She took him at his word and set up as a consultant, moving in 1899 to New York City, where her warning of impending disaster for a hotel where she stayed (it was burnt the following day) was widely reported and established her reputation. She operated from a studio in Carnegie Hall, and secured the repeal of a city statute banning fortune-telling.
Her social contacts brought in rich clients and substantial fees. One of her devotees was the film star Mary Pickford. J. P. Morgan Jr. used her advice in the conduct of his banking business. In 1930 she began giving radio broadcasts, and soon afterwards she published a manual, Astrology for Everyone. Her fame contributed to the birth of newspaper astrology.

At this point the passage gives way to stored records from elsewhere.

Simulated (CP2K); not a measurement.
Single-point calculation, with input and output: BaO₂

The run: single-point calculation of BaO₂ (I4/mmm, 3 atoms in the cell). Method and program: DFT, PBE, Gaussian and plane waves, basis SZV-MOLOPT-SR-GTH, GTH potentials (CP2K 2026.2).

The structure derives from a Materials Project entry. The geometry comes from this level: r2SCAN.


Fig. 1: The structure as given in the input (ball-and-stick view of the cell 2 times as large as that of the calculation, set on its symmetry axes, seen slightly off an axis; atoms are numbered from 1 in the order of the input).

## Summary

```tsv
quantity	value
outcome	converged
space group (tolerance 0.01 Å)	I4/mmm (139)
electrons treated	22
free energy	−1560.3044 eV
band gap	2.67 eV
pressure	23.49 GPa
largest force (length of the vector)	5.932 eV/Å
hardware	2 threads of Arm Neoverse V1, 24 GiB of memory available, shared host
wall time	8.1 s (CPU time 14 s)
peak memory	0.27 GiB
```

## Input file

Though she impressed individual clients, her successful forecasts of public events were only occasional. In 1931 she predicted that the United States would be at war within eleven years—correct, and mildly interesting, since eleven is a curious number to think of, and the natural ten would not quite have extended to December 1941. About the same time she made some observations on Edward, Prince of Wales, saying he was liable to run into trouble because of an interest in married women who would not be able to share his throne when he became king. Thus it turned out five years later when, as Edward VIII, he determined to marry an American named Wallis Simpson quickly after her divorce was finalized. The British government and the royal family refused to accept her as a potential queen, and he was forced to abdicate after reigning less than a year.
Like another popular prophet, Jeane Dixon, Evangeline Adams made several fairly accurate forecasts of the death of well-known people. These included the great operatic tenor Caruso, and, apparently, herself.